The recently-ended 2017 peak season saw Transpacific freight rates seriously underperform expectations, despite carriers reporting healthy demand growth and full vessels. The utilisation data in SeaIntel’s analysis, however, challenges that narrative, and provides for a sound justification for why freight rates were low despite healthy Y/Y demand growth of more than 10%: vessels were simply not full. 2017 utilisation on the Transpacific has only breached 90% in September 2017, and only marginally so, and with healthy demand growth the only logical explanation is excess capacity.
This tallies quite well with the analysis over the past several weeks where SeaIntel has found 2017 Q/Q capacity levels to significantly surpass that over previous years, primarily as carriers have almost abandoned the use of blank sailings as a tool to manage capacity. This also provides support for the concerns SeaIntel has raised in recent weeks of excess capacity for 2017-Q4, where the Q/Q capacity growth far exceeds the average of the past five years.

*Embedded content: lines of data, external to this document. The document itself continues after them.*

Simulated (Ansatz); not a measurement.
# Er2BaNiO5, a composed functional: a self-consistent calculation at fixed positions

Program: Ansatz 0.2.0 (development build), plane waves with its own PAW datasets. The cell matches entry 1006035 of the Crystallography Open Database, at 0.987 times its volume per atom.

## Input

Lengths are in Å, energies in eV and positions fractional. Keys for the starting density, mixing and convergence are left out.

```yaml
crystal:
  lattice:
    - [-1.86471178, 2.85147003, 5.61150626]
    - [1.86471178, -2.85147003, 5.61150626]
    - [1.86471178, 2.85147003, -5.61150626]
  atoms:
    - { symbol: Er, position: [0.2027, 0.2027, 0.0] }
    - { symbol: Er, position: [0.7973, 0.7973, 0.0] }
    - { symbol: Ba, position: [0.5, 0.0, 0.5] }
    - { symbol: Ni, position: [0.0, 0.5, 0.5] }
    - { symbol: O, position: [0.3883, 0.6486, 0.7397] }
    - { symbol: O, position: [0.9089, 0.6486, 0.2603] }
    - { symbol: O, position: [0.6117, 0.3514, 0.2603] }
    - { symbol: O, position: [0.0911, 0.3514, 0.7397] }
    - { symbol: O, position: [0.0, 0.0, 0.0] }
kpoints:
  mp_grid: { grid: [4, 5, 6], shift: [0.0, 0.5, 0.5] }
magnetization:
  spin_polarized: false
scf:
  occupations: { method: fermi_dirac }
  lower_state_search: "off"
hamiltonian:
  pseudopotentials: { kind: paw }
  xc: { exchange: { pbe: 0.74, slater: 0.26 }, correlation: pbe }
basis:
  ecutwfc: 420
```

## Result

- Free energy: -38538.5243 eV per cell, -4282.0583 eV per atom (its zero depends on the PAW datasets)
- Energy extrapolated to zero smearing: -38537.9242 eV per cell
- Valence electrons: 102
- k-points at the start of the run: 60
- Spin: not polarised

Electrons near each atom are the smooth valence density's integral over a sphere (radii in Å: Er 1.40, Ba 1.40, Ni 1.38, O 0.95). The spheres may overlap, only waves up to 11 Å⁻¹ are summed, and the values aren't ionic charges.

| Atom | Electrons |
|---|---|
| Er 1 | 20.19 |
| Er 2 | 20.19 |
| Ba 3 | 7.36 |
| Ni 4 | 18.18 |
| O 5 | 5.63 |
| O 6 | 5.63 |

While the relationship between nominal utilisation and SCFI spot rates is not as pronounced in the Asia-Europe trade as in the Transpacific trade, one still sees a quite strong link, with utilisation levels driving spot rate levels. Data further supports the challenges carriers have faced in raising freight rates in the 2017 peak season, as utilisation levels hovered around 83% in April-July 2017, but tumbled to 75% over the next two months. Unsurprisingly, spot rates started falling immediately after, dropping to an average of $783/TEU in September.
SeaIntel CEO Mr Alan Murphy added: “With volumes bound to drop in the fourth quarter relative to Q3 and capacity levels remaining high due to low levels of blank sailings, carriers are looking at a rather challenging freight rate environment in the fourth quarter, as also highlighted in our analyses of the past month.”